AMD SEV Virtual Machine Support

Hi folks, I wanted to give a quick update about SEV-SNP. There has been a lot of interest from the community around the its use and its potential to provide integrity protection and confidentiality to the replica nodes.

At DFINITY, we’ve been working for several months with the goal of rolling out SEV replicas to a subnet, and in the December 6th Global R&D, we demoed some of that work: SEV-SNP enabled replicas spinning up and joining a testnet after mutually attesting each other.

However, there is still some work to do specifically around replica upgrades, network integration and enabling disk and memory encryption.

For the time being, we are going to prioritize leveraging SEV-SNP to enhance the security of the boundary nodes instead of the replicas. As you may be aware, there is a roadmap to decentralize the boundary nodes that is being executed. It includes splitting the boundary nodes into an API boundary node and an HTTP Gateway.

  • API boundary nodes: Provide an endpoint that handles API canister calls by routing them to the correct subnet and replica node, and provides caching and rate-limiting to protect the IC. These nodes will be run by NNS-approved node providers and managed by the NNS.
  • HTTP gateways: Provide endpoints that terminate TLS and translate user HTTP requests to API canister calls. These nodes can be run by anyone.

SEV-SNP can be used to improve the security of these new components:

The first phase will be to use SEV-SNP for the HTTP gateways. Users would be able to independently verify that they are querying a known version of the gateway and be confident that the gateway is not intercepting or tampering with the traffic flowing through it. This is especially beneficial now that the service worker has been removed and we rely on the gateway for certifying HTTP responses.

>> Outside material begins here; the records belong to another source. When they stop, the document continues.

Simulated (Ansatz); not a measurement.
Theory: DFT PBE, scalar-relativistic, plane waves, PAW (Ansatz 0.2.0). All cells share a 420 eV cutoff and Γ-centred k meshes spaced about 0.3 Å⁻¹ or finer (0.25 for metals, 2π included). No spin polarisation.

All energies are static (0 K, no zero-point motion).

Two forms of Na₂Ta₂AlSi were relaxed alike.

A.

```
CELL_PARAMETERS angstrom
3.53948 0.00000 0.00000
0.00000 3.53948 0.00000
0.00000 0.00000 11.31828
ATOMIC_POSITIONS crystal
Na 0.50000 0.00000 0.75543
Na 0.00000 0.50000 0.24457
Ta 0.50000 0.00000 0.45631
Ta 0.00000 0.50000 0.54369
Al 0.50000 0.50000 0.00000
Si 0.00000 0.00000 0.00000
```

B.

The second phase will be to use SEV for the API boundary nodes. Today, a lot of the metrics that power the dashboard are emitted by the boundary nodes. API boundary nodes running on SEV-SNP increases the confidence in the accuracy of the scraped metrics. Moreover, it will ensure that the content of the API calls proxied by the API boundary nodes cannot be read by Node Providers.

Because these components are stateless, it removes a level of complexity and gives an opportunity to vet the technology before using it on replicas.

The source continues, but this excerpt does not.